Sri Lanka's former leader Mahinda Rajapakse Thursday applied to be a candidate in upcoming parliamentary elections seven months after his defeat in a presidential poll. Rajapakse, 69, signed nomination papers to stand in the August 17 election as a member of the main opposition United People's Freedom Alliance (UPFA), setting the stage for a comeback.
Rajapakse, who was toppled by his former ally and health minister Maithripala Sirisena, is one of 18 applicants from the third largest district - Kurunegala - ditching his smaller home constituency of Hambantota, party officials said. The former leader signed his nomination papers on Thursday night at his home in a suburb of Colombo in the presence of UPFA General-Secretary Susil Premajayantha. Nominations must be filed with the elections department by Monday.
President Sirisena took over leadership from Rajapakse soon after the January elections and the two men appeared bitter foes, but party seniors had been working on reconciliation between the two sides. However, Sirisena's office announced last week that he will not allow Rajapakse to be the UPFA's prime ministerial candidate nor would he permit him to stand as a district leader. Rajapakse loyalist Udaya Gammanpila said differences between the two sides had been ironed out clearing the way for Rajapakse to contest the forthcoming election without splitting the UPFA.

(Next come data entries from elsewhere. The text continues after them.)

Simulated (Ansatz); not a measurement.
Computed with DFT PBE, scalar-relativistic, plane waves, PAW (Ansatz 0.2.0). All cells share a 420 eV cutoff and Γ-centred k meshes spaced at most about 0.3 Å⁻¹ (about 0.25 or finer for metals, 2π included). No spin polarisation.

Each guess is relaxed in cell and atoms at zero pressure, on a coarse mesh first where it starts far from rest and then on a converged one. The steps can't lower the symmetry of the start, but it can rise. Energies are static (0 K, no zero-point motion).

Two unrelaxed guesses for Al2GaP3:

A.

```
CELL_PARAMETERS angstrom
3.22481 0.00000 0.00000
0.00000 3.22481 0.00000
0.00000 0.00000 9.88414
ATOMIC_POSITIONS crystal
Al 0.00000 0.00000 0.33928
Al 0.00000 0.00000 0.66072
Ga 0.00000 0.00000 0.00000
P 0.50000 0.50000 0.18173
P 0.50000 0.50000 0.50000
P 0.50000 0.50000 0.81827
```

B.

"Of course there were some differences, but all those have been sorted out now," Gammanpila told AFP. "We are confident we can emerge the largest single group and win the election." The governing United National Party (UNP), which backed Sirisena's victory, is equally confident that they can retain power. Rajapakse lost the January elections partly due to allegations that he and his immediate family siphoned off millions of dollars during his nine-year rule during which he crushed a Tamil rebellion for a separate state, a charge he has denied. Rajapakse, an ethnic Sinhalese, remains popular among big sections of the island's largest community for overseeing the defeat of the Tamil Tiger separatists in 2009.